7.9

Come to Daddy for Violence, Humor and a Lesson in Male Abandonment Issues

Movies Reviews Ant Timpson
Come to Daddy for Violence, Humor and a Lesson in Male Abandonment Issues

Ant Timpson’s Come to Daddy has a twist built into its first 40 minutes that’s so integral to the plot, calling it a “twist” feels like a trap, such that using it to describe what happens in Come to Daddy’s second act feels like a big old honking spoiler. But it isn’t a spoiler, it’s just plot development. Suffice it to say that when Norval (Elijah Wood), an effete mama’s boy and hyper-successful DJ, hikes out to a secluded and stylish bachelor cabin on a lake in Oregon to meet his dad, Brian (Stephen McHattie), for the first time in actual ages, their reunion is an instant disappointment. Their banter is awkward, for one thing, though maybe given the passage of time, this is unsurprising. For another, Brian is a lousy drunk and macho asshole who tests Norval’s brags about his life in the recording industry.

Grant that Norval lies about knowing Elton John, but also Brian’s a huge dick about the whole thing, and this is before he attacks Norval with a meat cleaver. “Come to daddy!” he slurs, swinging and slashing at his son before croaking thanks to a convenient heart attack. So long, dad; we barely knew ye. But not so fast: The coroners leave the body at the cabin, because they’re currently overstocked on corpses. Then Norval starts hearing loud clanging deep within the belly of the house. Then he finds a family photo album, hidden behind wood panelling, and “Brian” isn’t in any of the photos. Someone else is. Time to go check out that clanging noise.

Figuring out Come to Daddy is a wonderfully fruitless task. Movies like André Øvredal’s The Autopsy of Jane Doe immediately spring to mind as antecedents, being the story of people stuck in a space with a dead body as weird shit transpires about them. The Autopsy of Jane Doe this is not. It’s, well, it’s something else, and most of all it’s inspired. Ant Timpson zigs instead of zagging and swerves right instead of left while neither telegraphing his choices nor making choices that read as inorganic. He has an astounding affinity for the unexpected: Even when the full breadth of Come to Daddy is revealed, Timpson has more yet to show viewers, from cartoonish levels of ultra-violence, to random sex parties, to the final truth about Norval’s upbringing, and all the while the film manages to be both blackly hilarious and deeply moving.

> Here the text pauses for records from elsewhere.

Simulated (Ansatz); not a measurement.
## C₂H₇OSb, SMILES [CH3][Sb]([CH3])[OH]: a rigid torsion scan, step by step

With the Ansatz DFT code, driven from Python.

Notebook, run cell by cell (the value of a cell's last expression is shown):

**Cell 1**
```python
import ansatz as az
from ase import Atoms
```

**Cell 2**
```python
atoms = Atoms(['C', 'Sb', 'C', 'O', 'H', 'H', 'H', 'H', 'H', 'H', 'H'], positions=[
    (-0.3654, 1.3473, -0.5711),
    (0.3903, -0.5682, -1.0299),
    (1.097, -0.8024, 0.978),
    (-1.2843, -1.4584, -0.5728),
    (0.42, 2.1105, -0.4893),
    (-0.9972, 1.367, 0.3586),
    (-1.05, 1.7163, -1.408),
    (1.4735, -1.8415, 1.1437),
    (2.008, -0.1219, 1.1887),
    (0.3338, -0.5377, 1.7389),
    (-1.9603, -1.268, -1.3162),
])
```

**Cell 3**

Timpson might be good at forging trails off the beaten genre path, but he’s great at articulating theme. Come to Daddy goes from eerie to creepy to scary, then to thrilling, then to heartbreaking. Up front it’s a movie about paternal reconciliation gone wrong, but the more Norval’s attempts at reconnecting with dear old dad go wrong, the more the story stays on track. Beneath the blood and bleak comedy, this is the story of inherited male privilege colliding with abandonment anxiety. Norval’s a bit of a wanker, but the pain he carries with him—the pain inflicted by fatherhood in absentia—is so real, and given so much immediacy through Wood’s wounded yearling performance, that it’s impossible not to feel for him, especially as matters go from bad to worse to “what in the actual fuck.”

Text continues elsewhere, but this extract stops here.